The other 120 experts contribute nothing to this token. Their weights are never read from GPU memory during this forward. That’s where the compute saving comes from: 128 potential experts, only 8 activated.
Why softmax after top-k, not before?
There are two mathematically different ways to produce top-k expert weights. Call them:
- Variant A — softmax-then-topk. Softmax over all 128 logits, then keep the 8 highest. The 8 kept values were 8 entries from a 128-way distribution, so they do not sum to 1 and are individually tiny.
- Variant B — topk-then-softmax. Take the 8 highest logits, then softmax over just those 8. The 8 kept values sum to 1 by construction.
Qwen3 (and Mixtral, and most modern MoE models) use Variant B. It has two advantages: you only compute 8 exponentials instead of 128, and each activated expert gets a meaningful contribution (typically 5–25%) rather than a value that sums to 1/128 on average. See the Mixtral paper’s Eq. 1 for the exact form.
What is norm_topk_prob actually for, if Qwen3’s top-k weights already sum to 1?

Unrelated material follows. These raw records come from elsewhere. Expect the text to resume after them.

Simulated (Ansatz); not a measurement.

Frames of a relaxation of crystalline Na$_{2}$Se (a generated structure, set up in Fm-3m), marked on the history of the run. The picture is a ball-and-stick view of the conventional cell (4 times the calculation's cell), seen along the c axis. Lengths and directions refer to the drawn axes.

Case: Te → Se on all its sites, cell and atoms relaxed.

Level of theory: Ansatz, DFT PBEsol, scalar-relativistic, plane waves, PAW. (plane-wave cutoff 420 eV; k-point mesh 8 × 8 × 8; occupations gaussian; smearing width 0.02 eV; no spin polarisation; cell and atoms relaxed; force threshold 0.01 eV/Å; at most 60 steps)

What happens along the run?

The norm_topk_prob flag toggles a final topk_probs /= topk_probs.sum() renormalize step. Under Variant B above, that sum is already 1.0 ± ε (where ε ≈ 1e-7 from floating-point arithmetic), so for Qwen3 the renormalize is effectively a no-op. The flag exists because the same HF / SGLang MoE code path serves several other routing variants where it’s load-bearing:
- Sigmoid routing (DeepSeek-V3, some Qwen variants): each expert gets an independent sigmoid score in (0, 1) rather than a softmax-over-all-experts. The 8 kept sigmoid values sum to something arbitrary between 0 and 8. Renormalize is mandatory.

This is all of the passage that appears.